Losing the day/night cycle is pretty huge, in my opinion. Playing night maps was absolutely terrifying… and often very difficult. So much so that I would often plan around arriving at day time on the geoscape.

I always just wondered why the elite X-Com organization couldn’t seem to get it’s hands on night vision goggles. :P

What the f#@dk… I didn’t know that detail!

I think nice handmade maps are almost always preferable to a randomly generated map. In a game with randomly generated scenarios, there needs to be enough hand crafted maps that the repetition doesn’t break immersion and the scenario objectives need to not conflict with the map design. The optimal situation would be to have enough maps in the hopper that a player doesn’t see a map more than once. Failing that, the amount of repetition will slide towards random maps for me.

The scale would look like this:

HM<------------X------------->RM

On one end is all handmade maps and on the other is all random maps. Somewhere in the middle is the point at which the handmade maps repeat enough to make me want random maps more. My main concern with X-Com at this point is that the game falls somewhere past the X already.

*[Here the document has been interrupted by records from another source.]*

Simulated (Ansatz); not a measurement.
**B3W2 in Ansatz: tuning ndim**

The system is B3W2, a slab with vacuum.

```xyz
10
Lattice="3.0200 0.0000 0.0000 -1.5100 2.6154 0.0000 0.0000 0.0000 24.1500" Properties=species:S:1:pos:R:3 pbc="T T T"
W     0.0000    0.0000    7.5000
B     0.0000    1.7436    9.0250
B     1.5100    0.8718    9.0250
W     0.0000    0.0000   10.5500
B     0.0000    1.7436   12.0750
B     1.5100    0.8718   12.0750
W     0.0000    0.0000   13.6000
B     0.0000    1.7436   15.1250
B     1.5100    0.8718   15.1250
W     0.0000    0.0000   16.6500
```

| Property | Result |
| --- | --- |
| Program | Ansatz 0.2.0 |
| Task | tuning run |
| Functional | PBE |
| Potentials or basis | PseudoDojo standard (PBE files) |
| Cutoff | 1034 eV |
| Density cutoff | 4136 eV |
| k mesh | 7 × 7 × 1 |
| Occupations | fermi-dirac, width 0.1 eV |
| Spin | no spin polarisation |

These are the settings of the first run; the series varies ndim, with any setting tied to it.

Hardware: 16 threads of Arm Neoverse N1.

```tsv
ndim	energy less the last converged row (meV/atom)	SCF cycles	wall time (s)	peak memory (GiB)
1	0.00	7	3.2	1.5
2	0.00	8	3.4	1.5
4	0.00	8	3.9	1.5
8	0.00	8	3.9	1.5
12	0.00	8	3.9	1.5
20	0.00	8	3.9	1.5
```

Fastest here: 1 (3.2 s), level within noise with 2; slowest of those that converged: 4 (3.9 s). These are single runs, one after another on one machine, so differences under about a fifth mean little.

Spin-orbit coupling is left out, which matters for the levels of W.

For example, Diablo III’s outside areas have very little randomization. The geography is set and Blizzard just randomized mob spawns and small landmarks. By my third playthrough with a new character it got old. Torchlight 2’s completely random outside areas works a lot better for me in this regard.

Do you guys really feel X-Com’s random maps were so bad?
I think the building-block approach they took was pretty much the best of both worlds - especially considering what you could do now, with space limitations etc. hardly being an issue any more.

I only hope Firaxis will, at some point, release some modding tools allowing more levels to be added by enterprising modders.
The fact that the CivV SDK was never released doesn’t instill much confidence, though.


rezaf

I agree with you, Telefrog.

I think they used the right choice of handcrafted-ness. Lots of hand crafted maps, but done with lots reusable “stock” objects to alleviate the time/money needed to make them.
In other words, make a ton of generic objects like trees, bushes, cars, streetlamps, rocks, cornfields, and also different sized buildings, and then make several dozens maps, handcrafted so the general layout is distinct enough but not really “unique” in the content, but using the common objects.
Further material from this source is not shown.